It was quintessentially Schaeferesque -- the Bob Hope humor, the reflection on the state of the world, the genuine, heartfelt concern for the people of Maryland and the plain talk about tough times. Governor Schaefer's 1991 State of the State address was a call to innovative action. With the economy souring, the governor focused his Friday speech on a post-recession, post-war vision of Maryland, asking lawmakers to enact an agenda to put the state in a competitive position when hard times are over.
This is no easy mandate, particularly because it involves some new taxes, and voters trounced "tax-and-spend" candidates just last November. In his inimitable do-it-now style, however, Schaefer urged lawmakers to resist political pressure and to enact the recommendations of the Linowes Commission which would, among other things, provide money for bold and badly needed education reform. He asked them to raise the gas tax to maintain bridges and roads, and to enact sweeping growth control measures to protect Maryland's environmental integrity.

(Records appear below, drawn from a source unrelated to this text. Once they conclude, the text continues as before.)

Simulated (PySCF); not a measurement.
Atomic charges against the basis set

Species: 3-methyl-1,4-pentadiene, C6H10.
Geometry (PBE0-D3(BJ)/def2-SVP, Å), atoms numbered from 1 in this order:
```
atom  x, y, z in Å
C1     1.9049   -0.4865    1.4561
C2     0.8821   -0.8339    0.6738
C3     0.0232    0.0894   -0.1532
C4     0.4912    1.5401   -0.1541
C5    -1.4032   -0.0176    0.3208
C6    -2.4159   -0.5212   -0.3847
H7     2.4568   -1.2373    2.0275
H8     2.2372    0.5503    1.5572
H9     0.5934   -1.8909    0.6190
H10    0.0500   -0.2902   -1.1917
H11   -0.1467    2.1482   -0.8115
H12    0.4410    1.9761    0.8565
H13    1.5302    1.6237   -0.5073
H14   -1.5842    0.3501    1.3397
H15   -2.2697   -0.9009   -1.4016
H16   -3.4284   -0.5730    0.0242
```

Although Schaefer's goals are indisputably worthy, most legislators remain unconvinced that this is the right time to raise taxes or clamp down on growth. Still, the fiscal state of the state virtually ensures that some of the Linowes recommendations will be at least partially implemented; expect a political slug-fest over which ones and in what form. Clearly, Schaefer's initiatives that jTC don't require new money stand a better chance of approval. Among the most promising are the privatization of the Hickey School, a ban on military-style assault weapons, reorganization of health and human resource departments to create a new agency to oversee services for the poor and a state takeover of the city jail and the Baltimore zoo which would, at least, set a precedent for helping the financially strapped city.